Monday, August 29, 2016

Creating consequences

     The greatest satisfaction to me as a writer is touching other souls out there with a bit of knowledge new to them, or with some emotion that warms them or moves them to think a little more deeply about some aspect of life.  Or simply provides them with a vicarious escape into adventure or intrigue for a few hours.  I keep a nice thick file of e-mails and notes from readers who’ve liked my work.

     I sincerely hope my writing will never incite anyone to violence or cause anyone undue distress.

     Sadly, I don’t think our modern media has any such reservations, and I wonder if they take any responsibility at all for so often severely slanting the news that violence or despair or depression among many is the tragic result.
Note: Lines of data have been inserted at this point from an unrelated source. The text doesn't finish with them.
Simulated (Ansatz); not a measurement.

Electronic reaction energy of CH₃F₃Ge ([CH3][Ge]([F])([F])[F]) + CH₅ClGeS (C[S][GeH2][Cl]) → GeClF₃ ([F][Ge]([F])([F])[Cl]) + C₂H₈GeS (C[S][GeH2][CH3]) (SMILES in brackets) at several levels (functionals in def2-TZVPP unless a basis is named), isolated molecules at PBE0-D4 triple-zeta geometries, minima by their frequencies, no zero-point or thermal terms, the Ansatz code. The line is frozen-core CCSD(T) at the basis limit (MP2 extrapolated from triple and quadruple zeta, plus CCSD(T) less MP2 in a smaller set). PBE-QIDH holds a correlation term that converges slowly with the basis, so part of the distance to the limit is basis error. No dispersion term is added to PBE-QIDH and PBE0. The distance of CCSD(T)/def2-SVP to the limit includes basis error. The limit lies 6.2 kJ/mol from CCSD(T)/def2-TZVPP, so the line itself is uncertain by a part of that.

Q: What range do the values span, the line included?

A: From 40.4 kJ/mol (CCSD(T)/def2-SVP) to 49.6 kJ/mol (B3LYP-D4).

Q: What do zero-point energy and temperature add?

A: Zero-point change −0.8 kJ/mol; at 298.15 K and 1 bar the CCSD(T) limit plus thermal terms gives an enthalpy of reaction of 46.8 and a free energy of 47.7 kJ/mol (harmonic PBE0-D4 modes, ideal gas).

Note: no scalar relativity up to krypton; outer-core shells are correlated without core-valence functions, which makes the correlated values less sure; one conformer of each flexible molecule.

     When, for example, the beautiful TV talking heads in recent times have harped on single inflammatory phrases such as “unarmed black teenager” over and over and over, without ever telling the whole story, it is little wonder that riots have followed and that police have come under violent attack.  Equally dangerous are those TV stories that expose some weakness in our system that could be exploited by terrorists.  And the media will jump all over any story about terror incidents, granting the terrorists vast publicity—exactly what they were seeking.  Yet the media seem to admit no culpability whatsoever in any of this.

     Our words in fiction or in the media have tremendous power to help people.  Or to goad them to do wrong.

     Those of us who write fictional stories or report on real ones have an unwritten obligation to always take most seriously the potential consequences of our words.


Phil



Monday, August 22, 2016

Autographs

     When I first began selling my debut novel in stores, I couldn’t believe anyone would want my autograph, and I still can’t quite believe it five books later.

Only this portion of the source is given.